The notation $\mathbb{Z}[i]/(p)$ means $\mathbb{Z}[i]$ modulo the ideal generated by $p$, i.e., the multiples of $p$ (in the Gaussian integers).
The expression on the right is supposed to be $\mathbb{Z}_p[x]/(x^2+1)$. So first, $\mathbb{Z}_p$ is the integers modulo $p$, $\mathbb{Z}/p\mathbb{Z}$. Then you take $\mathbb{Z}_p[x]$, which are the polynomials with coefficients in $\mathbb{Z}_p$. Finally, you take the quotient modulo $x^2+1$, which means two polynomials with coefficients in $\mathbb{Z}_p$ are equivalent if and only if their difference is a multiple of $x^2+1$ (multiple in $\mathbb{Z}_p[x]$).

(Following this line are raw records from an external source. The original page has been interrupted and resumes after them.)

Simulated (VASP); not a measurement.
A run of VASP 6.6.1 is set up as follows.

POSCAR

If you know the Isomorphism Theorem for rings, then the simplest way to do this is to construct a ring homomorphism either from $\mathbb{Z}[i]$ to $\mathbb{Z}_p[x]/(x^2+1)$ that is onto, and has kernel equal to the multiples of $p$; or a ring homomorphism from $\mathbb{Z}_p[x]/(x^2+1)$ to $\mathbb{Z}[i]/(p)$ that is onto and whose kernel are exactly the multiples of $x^2+1$. The latter is probably simpler.
If you don't know the Isomorphism Theorem for rings, you can try to define a homomorphism directly. You want to decide how to map an equivalence class of the form $a+bi + (p)$ ($a,b\in\mathbb{Z}$) to an equivalence class of the form $\overline{r}+\overline{s}x + (x^2+1)$, where $\overline{r}$ and $\overline{s}$ are integers modulo $p$ (you should first prove that every element in $\mathbb{Z}_p[x]$ is equivalent modulo $x^2+1$ to a polynomial of degree at most $1$; try using the division algorithm). There is an obvious choice: map $a+bi + (p)$ to $\overline{a}+\overline{b}x + (x^2+1)$ (the reason you would want to do this is that $x+(x^2+1)$ satisfies $t^2 + 1 = 0$ in $\mathbb{Z}_p[x]/(x^2+1)$; that is, it is a "square root of $-1$", just like $i$). You would need to show this is well-defined, one-to-one (on classes), onto, and a ring homomorphism.